Nolan's latest outing, his first solo screenwriting credit since his debut feature Following, is heavy duty science fiction, densely plotted and filled with fresh, exciting ideas.
That's the good part. I'll get to the not-so-good part in a minute.
Inception follows a team of "extractors" – criminals who use technology to infiltrate the literal dreams of corporate executives, then steal their ideas for rival companies – who have been assigned an unusual case: to go inside the head of a young executive (Cillian Murphy) in order to plant an idea there. It's a tricky maneuver known as, you guessed it, an "inception".
Leonardo DiCaprio, leading an all-star cast, agrees to the job if it means he will be allowed back in the United States to be with his children. (Why he had to leave the US is something I won't reveal here.) What unfolds is a mind-bending heist movie with shades of James Bond, The Matrix, even Solaris, as Leo's own demons follow him into other people's dreams, and put him and his team at risk of a fate possibly worse than death.
Nolan's script is dizzyingly complex, though the story flows fairly logically without losing the audience. It was only after the film was over that I started counting all the problems I had with it. To name most of them here would be to spoil much of the plot, but a general issue I had is that the "dream world", as Nolan depicts it, has little relation to the actual dreams we all experience.
Nolan's defense may be that his team of idea thieves are not entering a person's dream already in progress, but manufacturing said dream out of whole cloth. So if your high school English teacher doesn't make an appearance, or if you aren't suddenly naked, it's because you're not in control – Leo and company are.
Still, there seems something missing in this all-too-literal dreamscape of Nolan's. A sense of fantasy, perhaps. Or surprise. Or even surrealism: early on, Ellen Page's character, drafted as an "architect" with the job of creating the dreamer's world, does some nifty landscape modeling, but the visual coolness of this idea is almost instantly negated when DiCaprio warns her not to invent anything too weird-looking, or else the dreamer's "projections" – the movie extras who populate the dream's background – will get suspicious and even attack. Uh, and why is that? It's one of many plot contrivances that don't make sense in the long run: after all, if these "extractors" can build the world, then why can't they control the "projections"?
Similarly, there's a moment where Tom Hardy's character – a "forger", or shape-shifter – pulls out a comically huge gun, telling Joseph Gordon-Levitt, "You have to dream bigger, darling." It's a cute moment that sheds light on the potential for the dream team to do whatever they want – after all, if a whole city full of projections is already attacking you, there's no reason you can't start flying or become 100 feet tall, since you're no longer trying to evade attention – but again, Nolan drops this idea as quickly as he introduces it.

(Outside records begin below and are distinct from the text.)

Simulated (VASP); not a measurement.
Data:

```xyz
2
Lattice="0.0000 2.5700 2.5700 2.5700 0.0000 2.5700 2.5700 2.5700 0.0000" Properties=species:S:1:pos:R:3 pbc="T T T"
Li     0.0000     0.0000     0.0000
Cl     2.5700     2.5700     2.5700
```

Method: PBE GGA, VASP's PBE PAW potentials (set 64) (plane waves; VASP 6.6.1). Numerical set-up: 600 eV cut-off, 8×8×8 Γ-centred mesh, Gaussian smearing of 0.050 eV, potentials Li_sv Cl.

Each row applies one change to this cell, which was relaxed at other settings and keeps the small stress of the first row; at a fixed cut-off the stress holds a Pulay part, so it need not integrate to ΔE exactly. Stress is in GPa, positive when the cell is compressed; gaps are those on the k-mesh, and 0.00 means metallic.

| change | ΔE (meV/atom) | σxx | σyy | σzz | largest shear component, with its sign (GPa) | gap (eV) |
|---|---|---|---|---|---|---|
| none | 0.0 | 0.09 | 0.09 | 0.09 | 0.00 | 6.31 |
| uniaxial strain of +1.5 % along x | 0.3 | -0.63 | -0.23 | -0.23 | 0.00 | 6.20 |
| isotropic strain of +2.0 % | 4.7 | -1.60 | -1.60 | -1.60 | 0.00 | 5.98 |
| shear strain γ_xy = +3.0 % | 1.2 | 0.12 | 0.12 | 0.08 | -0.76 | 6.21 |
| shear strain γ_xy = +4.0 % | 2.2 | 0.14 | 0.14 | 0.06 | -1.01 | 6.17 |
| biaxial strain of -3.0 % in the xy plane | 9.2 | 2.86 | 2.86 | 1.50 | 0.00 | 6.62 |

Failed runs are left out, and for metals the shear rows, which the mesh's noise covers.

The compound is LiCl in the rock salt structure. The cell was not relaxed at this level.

There are many other details which Nolan intentionally does not address: is this "dream-sharing" technology so commonplace that everybody knows about it? Is that what Michael Caine, playing DiCaprio's father, is teaching in Paris? Why is Page so adept at constructing dreams within dreams within dreams, even though she's a neophyte?
The main problem with Inception is that Nolan's head is bursting with so many ideas that, in his scramble to squeeze them all into a breathlessly paced storyline, a few are over-explained, some contradict themselves, and many are inadequately explored. To further confuse things, Nolan attempts to balance the sci fi thrills with genuine human emotion, although only DiCaprio and to a lesser extent Murphy are given any depth to their characters.
Still, during the two and a half hours that I was watching Inception, I was quite impressed with the concept, the cast, Nolan's filmmaking craft, and of course the awesome visuals, though I wish the story wasn't so dad-gummed serious about everything. Both Nolan and DiCaprio try too hard for profundity in their work. I hope they each find some room to lighten up. It is possible to tell a dramatic – even gripping – story without wallowing in gloom.